When a cyber-attack hits, what separates disruption from disaster is how well an organisation can contain the damage and get back on its feet. That was the theme of a TEISS dinner at the House of Lords, hosted by BT and Illumio, where senior executives discussed how companies can recover and even improve after a breach.
Trevor Dearing, Director of Critical Infrastructure Solutions at Illumio, explained how his company uses micro-segmentation to ensure that businesses can continue to operate, even while a cyber-attack is underway. He described his firm’s approach with a simple image: “Imagine someone breaks into your house – we keep them locked in one room.”

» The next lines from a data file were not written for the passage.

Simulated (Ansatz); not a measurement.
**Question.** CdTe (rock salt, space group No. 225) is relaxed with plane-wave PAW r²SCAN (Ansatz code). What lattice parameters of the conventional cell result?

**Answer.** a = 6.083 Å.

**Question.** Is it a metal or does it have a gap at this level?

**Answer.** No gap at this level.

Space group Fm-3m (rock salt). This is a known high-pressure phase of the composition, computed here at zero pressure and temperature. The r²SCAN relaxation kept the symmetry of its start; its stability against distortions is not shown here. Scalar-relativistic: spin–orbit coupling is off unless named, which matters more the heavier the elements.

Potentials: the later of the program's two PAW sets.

For Tristan Morgan, Managing Director of Cybersecurity at BT, the focus is no longer on avoiding attacks altogether. “We all know it’s not if but when,” he said. “What matters is how resilient you are and how fast you can bounce back.”
A shifting threat picture
Artificial intelligence (AI) has changed the rhythm of both cyber-defence and attack. Several guests said AI use in the business introduces new vulnerabilities. However, others said they treat it as just another technology that must be secured with the usual fundamentals, by knowing what data it touches, who can reach it and where it connects.
At the same time, AI is already part of the defensive toolkit. Some attendees talked about using it to sweep networks for weak spots or model how incidents might spread. Yet criminals are doing the same in reverse.
Fraudsters use automated tools to gather online material about executives that they can use to craft convincing phishing messages.
Morgan noted that BT has seen malicious text messages double in 18 months, evidence that automation is helping attackers dramatically increase their output. But others said the most stubborn risk remains older systems that were never designed to face the internet. Long lifecycles and bespoke software leave vital machinery exposed. “Legacy kit is still where the holes are,” one participant admitted.
Laying the groundwork
Preparation, attendees agreed, starts with deciding what services are crucial to the business. Organisations should know which services form their “minimum viable company” and have plans to restore those first. One way to identify them is to consider how the company would continue if a particular service was unavailable, and what would be needed to get it back online.
Of course, people are more important than technology. “Staff are your first line of defence,” said one delegate. Security awareness must be a year-round effort, and not just an annual tick-box exercise. Attendees recommended working with the organisation’s learning and development teams because they have expertise in teaching.
Asked whether endless reminders about inevitable breaches might make employees fatalistic, attendees suggested that nobody wants to be the person who causes real damage. That instinct depends on culture.
Supply-chain exposure came up repeatedly. Few organisations know much about their suppliers’ suppliers, and that hidden layer is often where compromises occur.
Governance was another theme. Policies and playbooks must keep pace with changing technology, and regulation, participants said, should be seen as the floor, not the ceiling. Building a co-operative relationship with regulators was described as valuable preparation.
The only way to ensure that all these measures are effective is with regular testing. Table-top drills and live simulations expose gaps that paperwork misses, from communications to technical recovery. “Be honest about what you’ve really tested,” urged one attendee. Full rebuild rehearsals are costly, requiring a separate environment, but organisations that can provide them will be better prepared.
Resilience as the new normal
When an attack happens, hesitation can be disastrous. “Doing nothing is still a choice,” said one executive. Quick decisions, backed by a clear chain of command, sustain momentum.
Most agreed the real engine room of any response is one layer below the executive team: the specialists who know the systems inside out. Having an incident-response “A-team” ready to act at short notice can be valuable.
But an incident is emotionally and mentally challenging. Supporting the people who are dealing with it is vital. Some organisations appoint a chief care officer during crises to handle logistics, food, rest breaks and childcare, so responders can focus. Long incidents test morale as much as technology.
Keeping the customer viewpoint front and centre often helps steer decisions. “If you act in the customer’s interest, the right choices usually follow,” one guest observed.
As the dinner ended, Morgan reflected that the group had a very mature understanding of the challenges. “Everyone recognises that technology brings benefits as well as exposure,” he said.
Dearing agreed that the discussion marked a cultural shift. “We’ve moved from talking about cyber-security to talking about resilience,” he said. “Breaches will happen, that’s a fact. What counts is keeping the business running while you deal with them.”